Final answer:
The maximum distance the spring stretches when the fish falls from rest is sqrt(2) times the equilibrium stretch distance d, derived from energy conservation principles and Hooke's Law.
Step-by-step explanation:
The student has asked about the behavior of a fish attached to a vertical spring, specifically how far the spring will stretch if the fish is allowed to fall from rest.
When the fish is slowly lowered to its equilibrium position, the system reaches a state where the force due to gravity (Fg = mg) is balanced by the spring's restoring force (Fspring = k*d), where m stands for the mass of the fish, k is the spring constant, and d is the displacement caused by the fish at equilibrium.
To calculate the spring constant, we use Hooke's Law: F = k*d, and since F equals the weight of the fish (Fg = mg), we get k = mg/d.
When the fish is dropped from the height of the unstretched spring, it converts gravitational potential energy into kinetic energy and then into elastic potential energy of the spring at the maximum stretch.

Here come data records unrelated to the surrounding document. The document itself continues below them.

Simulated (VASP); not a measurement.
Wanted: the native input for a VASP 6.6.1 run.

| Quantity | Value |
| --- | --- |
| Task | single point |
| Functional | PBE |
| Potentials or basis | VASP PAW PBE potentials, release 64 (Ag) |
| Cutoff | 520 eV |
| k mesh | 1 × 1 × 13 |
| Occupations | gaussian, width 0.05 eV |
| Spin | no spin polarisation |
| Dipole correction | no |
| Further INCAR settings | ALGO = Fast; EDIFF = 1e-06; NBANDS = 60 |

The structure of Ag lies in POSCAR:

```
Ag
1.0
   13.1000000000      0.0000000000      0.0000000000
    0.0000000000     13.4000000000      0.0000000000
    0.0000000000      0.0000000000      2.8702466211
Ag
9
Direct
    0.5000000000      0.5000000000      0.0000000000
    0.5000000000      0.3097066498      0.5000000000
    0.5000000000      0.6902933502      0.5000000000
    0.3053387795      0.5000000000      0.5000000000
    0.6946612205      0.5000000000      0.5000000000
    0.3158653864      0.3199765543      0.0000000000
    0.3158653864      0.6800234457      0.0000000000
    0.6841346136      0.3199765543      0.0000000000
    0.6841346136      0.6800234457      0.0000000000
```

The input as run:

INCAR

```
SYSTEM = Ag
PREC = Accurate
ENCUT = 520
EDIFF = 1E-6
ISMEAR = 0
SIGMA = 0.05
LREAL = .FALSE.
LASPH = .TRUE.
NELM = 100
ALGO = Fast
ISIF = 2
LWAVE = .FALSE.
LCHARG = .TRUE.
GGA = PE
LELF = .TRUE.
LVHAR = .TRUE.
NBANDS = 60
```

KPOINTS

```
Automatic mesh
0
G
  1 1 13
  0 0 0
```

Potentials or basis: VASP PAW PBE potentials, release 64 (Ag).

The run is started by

At the maximum displacement, all the gravitational potential energy has been converted into elastic potential energy. We can equate gravitational potential energy at the point of release (m*g*d) to the elastic potential energy at the maximum stretch (1/2*k*x^2), where x represents the maximum displacement.
Substituting the value of k calculated earlier gives us an equation in terms of m, g, and d that can be solved for x. The result is x = sqrt(2)*d, meaning that the spring will stretch sqrt(2) times the distance d at the maximum displacement.